IT could have been a scene from a Dickens novel. A small child, five or six years old, shivering in rags, her nose pressed against the mullioned window of some eating house, in which an uncaring man, barely 12-inches away from that nose and comfortable in a leather armchair, tucked into a pie on the coldest night of the year.
The only differences were that the child was beautifully dressed in colourful eastern clothes and a warm jacket; the window, plate glass, was that of the Cowley Road branch of the Subway cafe chain, while the man – a far-from-uncaring me – ate a chocolate cookie and sipped Coca Cola on Tuesday afternoon, the warmest day of the year thus far. The leather chair was the only constant in the equation.
The girl’s large brown eyes stared enviously at the cookie, then accusingly at me. She did not return my warm smile.
Her mother was in animated conversation with two friends, unaware of her daughter piling on the guilt. Meanwhile the cookie stuck in my throat. I would gladly have bought the child a boxful of both just to escape the condemnation, but it wouldn’t have been the done thing.
Minutes felt like hours. Eventually I finished.

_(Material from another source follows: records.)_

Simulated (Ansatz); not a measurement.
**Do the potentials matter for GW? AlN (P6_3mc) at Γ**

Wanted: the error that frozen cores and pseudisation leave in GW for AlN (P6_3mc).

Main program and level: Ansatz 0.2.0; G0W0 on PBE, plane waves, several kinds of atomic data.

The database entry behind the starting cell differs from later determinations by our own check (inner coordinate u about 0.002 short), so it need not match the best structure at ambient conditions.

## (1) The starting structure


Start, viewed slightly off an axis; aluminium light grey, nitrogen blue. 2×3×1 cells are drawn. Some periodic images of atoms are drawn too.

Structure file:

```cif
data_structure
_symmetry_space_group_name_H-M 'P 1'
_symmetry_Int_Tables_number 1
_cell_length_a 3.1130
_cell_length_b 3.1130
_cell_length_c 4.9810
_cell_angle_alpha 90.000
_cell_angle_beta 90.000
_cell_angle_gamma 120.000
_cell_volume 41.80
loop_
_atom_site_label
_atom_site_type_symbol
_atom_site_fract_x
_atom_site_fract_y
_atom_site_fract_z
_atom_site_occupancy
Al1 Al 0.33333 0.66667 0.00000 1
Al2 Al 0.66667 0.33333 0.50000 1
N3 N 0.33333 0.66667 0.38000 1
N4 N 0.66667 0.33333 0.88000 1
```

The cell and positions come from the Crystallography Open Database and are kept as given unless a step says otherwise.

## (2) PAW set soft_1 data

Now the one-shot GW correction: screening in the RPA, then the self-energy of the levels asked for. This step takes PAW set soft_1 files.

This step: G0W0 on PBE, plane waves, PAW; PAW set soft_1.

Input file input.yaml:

When I turned, the child and her mother had gone. What a relief!
Heading for the city centre, suddenly I saw them again. The child was making short work of a cookie much larger than the one she’d coveted – never giving me so much as a second glance.
THE couple were old – I suspect very old – small, frail, and out of place in the noisy, workmen-filled High Street.
A sleepy village in the Chilterns or the Cotswolds would have been more in keeping.
He, wearing an old-fashioned cap and she a tiny hat from another age, they held hands like a young courting couple as they looked to cross the street when temporary traffic lights brought traffic to a brief standstill.
They waited for fully five minutes after she had pulled him from the path of an approaching bus. She was not amused.
Minutes later the coast was clear. “Let’s make a dash for it,” said the man with surprising enthusiasm. She burst into laughter.
“I will if you think you can,” she said between chuckles. He saw the funny side and joined in, ensuring they missed another ‘window’.
Eventually they made a move. Still hand in hand, they shuffled at snail's pace to the other side where they were swallowed up in a large crocodile of tall foreign students.
FINALLY a notice on a soon-to-close store in Banbury: ‘All items £2. Some may cost more.’